I’m sorry to be so late in congratulating you on your appointment as Conservative Party chairman — though to do so at all may be an error of judgement and taste.

After all, you are the eleventh chairman to hold the post in the past five years. That’s an incumbency rate of less than six months each — a fact which highlights not only the chaos of the last government, but the withering of a once formidable post.

For amongst those successors to Rab Butler, Iain Macleod, Cecil Parkinson and Chris Patten were Amanda Milling, Andrew Stephenson, Sir Jake Berry and Richard Holden. This is so backward a progress as to make one doubt the truth of evolution.

But there is more to the matter than yesterday’s politicians always looking bigger than today’s — a view usually formed less by objectivity than nostalgia. The post has shrivelled because the party has shrivelled. This raises the question of whether there can truly be a Conservative electoral recovery without a revived Conservative Party.

Size isn’t everything, but it matters. Conservative membership maxed out in the early 1950s, reaching a peak of some 2.8 million members. Lewis Baston’s biography of Reginald Maudling gives the flavour of the times. “Something like one elector in five in Barnet was a Conservative Party member,” he writes.

One wonders how many electors are Conservative members now — in Chipping Barnet and everywhere else. Whatever the answer may be, the seat went Labour in June, for the first time in its history. Admittedly, Conservative membership is no longer a mark of social respectability. The reverse, if anything.

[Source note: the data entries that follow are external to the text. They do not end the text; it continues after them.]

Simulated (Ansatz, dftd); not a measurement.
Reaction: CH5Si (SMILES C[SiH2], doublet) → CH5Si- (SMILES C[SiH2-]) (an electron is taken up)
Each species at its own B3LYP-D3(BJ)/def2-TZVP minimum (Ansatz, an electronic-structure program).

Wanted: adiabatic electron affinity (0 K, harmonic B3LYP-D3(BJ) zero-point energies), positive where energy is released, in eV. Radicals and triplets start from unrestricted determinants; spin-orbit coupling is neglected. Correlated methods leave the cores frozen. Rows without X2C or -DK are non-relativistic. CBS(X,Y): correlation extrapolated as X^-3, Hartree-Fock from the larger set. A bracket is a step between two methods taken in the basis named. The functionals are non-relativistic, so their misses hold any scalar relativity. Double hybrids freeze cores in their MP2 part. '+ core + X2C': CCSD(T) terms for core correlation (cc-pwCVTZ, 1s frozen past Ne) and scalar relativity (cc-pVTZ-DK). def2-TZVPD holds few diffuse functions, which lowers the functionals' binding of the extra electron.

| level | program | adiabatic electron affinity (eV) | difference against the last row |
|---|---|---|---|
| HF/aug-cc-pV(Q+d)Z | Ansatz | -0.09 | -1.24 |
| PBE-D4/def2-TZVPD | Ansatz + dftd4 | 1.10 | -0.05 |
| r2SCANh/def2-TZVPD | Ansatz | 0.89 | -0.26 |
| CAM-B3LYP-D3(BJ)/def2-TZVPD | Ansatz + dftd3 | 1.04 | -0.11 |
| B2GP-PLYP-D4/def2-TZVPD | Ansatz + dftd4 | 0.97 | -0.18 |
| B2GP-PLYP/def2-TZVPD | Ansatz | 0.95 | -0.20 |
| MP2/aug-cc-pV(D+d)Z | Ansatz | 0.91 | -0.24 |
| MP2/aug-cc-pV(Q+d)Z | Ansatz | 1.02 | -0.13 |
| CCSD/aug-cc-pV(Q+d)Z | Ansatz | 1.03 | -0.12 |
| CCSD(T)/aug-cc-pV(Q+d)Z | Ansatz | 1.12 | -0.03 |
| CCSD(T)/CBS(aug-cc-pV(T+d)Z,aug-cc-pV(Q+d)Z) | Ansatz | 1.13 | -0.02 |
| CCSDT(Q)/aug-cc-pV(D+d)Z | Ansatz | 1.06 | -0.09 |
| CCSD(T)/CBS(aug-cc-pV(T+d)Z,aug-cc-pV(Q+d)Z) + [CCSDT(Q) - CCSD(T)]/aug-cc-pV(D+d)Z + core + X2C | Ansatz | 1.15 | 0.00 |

People now have options they didn’t then. The Young Conservatives famously operated as a marriage bureau during those post-war years. But the deep, deep peace of the double bed has been superseded by the hurly-burly of online dating. I understand that being a self-declared Conservative in the exciting world of Bumble and Grindr is no guarantee of romantic success.

Nonetheless, the gradual widening of those options didn’t swiftly extinguish mass Conservative membership. As recently as 1990, it stood at about a million members — roughly one in 40 of the adult population. That was a formidable distribution mechanism for Conservative attitudes, arguments and, yes, ideas.

The party no longer declares its membership. Your predecessor but one, Greg Hands, said that this is because “it kind of creates media stories about short-term rises and falls in membership, which can sometimes be related to operational things, rather than the affection in which the party is held at any given time”.

Corbynistas, Cleggmaniacs, Faragistas: they have their exits and their entrances

But the same might be said of, say, the Campaign for Real Ale — which had about 180,000 members last time I looked. That’s rather more than the 142,000 or so who voted in the 2002 leadership election in which Liz Truss bested Rishi Sunak. Whatever the current Conservative membership figure may be, one can’t imagine the Campaign for Real Ale withholding its membership figure, on the ground that the media might otherwise report in a way that would displease its members. Or at least its governing authorities.

It will be claimed that the age of mass party political membership is dead — killed off by social change, the idiot wind of hysterical media and politicians’ own foibles and failures. The eruption of Reform UK proves this case rather than the reverse. It now claims a membership of about 45,000.

But members of Reform UK, of course, aren’t really members of a political party at all — if by that term one means a body which at least pretends to self-government. Nigel Farage owns 53 per cent of the party. In essence, it’s his property, and Reform UK’s members have no meaningful rights at all. Properly speaking, they are supporters, not members. Reform UK is a fan club, not a political party.

Is this the wave of the future? Reform UK may be a Potemkin party, as the Brexit Party was before it. Perhaps this is how it will be: new political movements will come like the thunder and vanish like the wind — illuminating the political landscape with a lightning flash before vanishing into the darkness from which they came. Corbynistas, Cleggmaniacs, Faragistas: they have their exits and their entrances.

It may be significant that Farage himself doesn’t seem to see it that way. Look at a map of where Reform UK came second in the general election: south Essex, South Wales, parts of Merseyside and Greater Manchester, much of the North East. That’s where the new competitor to the Conservative Party will make its push in local elections — as UKIP did before it, briefly becoming the fourth party of local government in England.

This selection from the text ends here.